Cross-section of Roberts #3 well
FIGURE 7 Schematic cross-section of Roberts #3 well

Structural Influences on Wellbore Design

Once the candidate well was chosen, the next step was to determine the best direction in which to drill the lateral extension. Wellbore azimuth was influenced by three key structural parameters: (Figure 8: Structural factors).

Structural factors, Structural Influences on Wellbore Design
FIGURE 8 Structural factors
  • Fractures: To obtain optimal production, the lateral wellbore needed to be placed at right angles to the natural fracture system. A Circumferential Borehole Imaging Log (CBIL) was therefore run in the Roberts #3 to determine the orientation of fractures within the Whirlpool Sandstone. This log revealed a fracture trending NNE-SSW, normal to the principal stress field.
  • Faulting: Two faults, trending NNW-SSE, lie to the east and west of the Roberts #3 well.
  • Water Contact: The field’s original gas-water contact south of the well.

These factors led the Geosteering Team to select the optimal azimuth for the sidetrack well. A wellbore drilled perpendicular to the predominant fracture trend would increase the likelihood of intercepting the greatest number of fractures, greatly increasing permeability and enhancing deliverability of the wellbore. The CBIL interpretation indicated the well should be sidetracked either to the NNW or the SSE. This direction parallels two faults near the well, and thus reduces the chance of crossing one of the faults. However, by turning NNW, the wellbore would drill updip, away from the gas-water contact to the south. With this in mind, the Geosteering Team selected a kickoff azimuth of 330º (N30W).

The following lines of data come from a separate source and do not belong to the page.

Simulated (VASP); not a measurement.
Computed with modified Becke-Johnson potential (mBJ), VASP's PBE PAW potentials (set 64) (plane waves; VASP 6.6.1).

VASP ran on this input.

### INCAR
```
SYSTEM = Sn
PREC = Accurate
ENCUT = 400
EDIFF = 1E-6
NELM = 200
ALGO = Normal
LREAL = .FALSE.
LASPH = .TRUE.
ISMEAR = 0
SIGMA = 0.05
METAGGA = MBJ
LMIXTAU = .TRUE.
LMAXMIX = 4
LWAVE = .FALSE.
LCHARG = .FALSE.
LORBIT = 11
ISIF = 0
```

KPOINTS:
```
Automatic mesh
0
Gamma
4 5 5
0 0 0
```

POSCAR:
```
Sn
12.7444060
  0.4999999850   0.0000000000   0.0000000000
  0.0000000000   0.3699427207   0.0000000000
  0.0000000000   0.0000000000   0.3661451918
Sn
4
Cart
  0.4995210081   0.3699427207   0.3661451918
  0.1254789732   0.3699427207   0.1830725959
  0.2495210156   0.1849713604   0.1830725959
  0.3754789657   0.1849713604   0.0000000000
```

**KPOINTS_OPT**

Well Plan -Roberts #3 Sidetrack

Given the wellbore azimuth, target depth, and dip, the overall design for this short/medium-radius well became a matter of simple geometry. Basically, the plan called for two bridge plugs to be set in the Roberts #3 (Original Hole): one plug at the top of the reservoir storage zone, and the other plug at the kick-off point. (Figure 9: Animated drilling plan). After orienting and setting a whipstock, a 4 3/4 inch mill would be used to open a window in the 5 1/2 inch casing. This provided the opening to drill a 4 3/4 inch oriented hole from KOP to approximately 3242’ MD / 3188’ TVD, building angle at a rate of 0.6º per foot, over a radius of 150-feet. After landing in the target zone, an oriented hole would be drilled within the payzone for approximately 1000 feet (from 3243’ to 4243’ MD).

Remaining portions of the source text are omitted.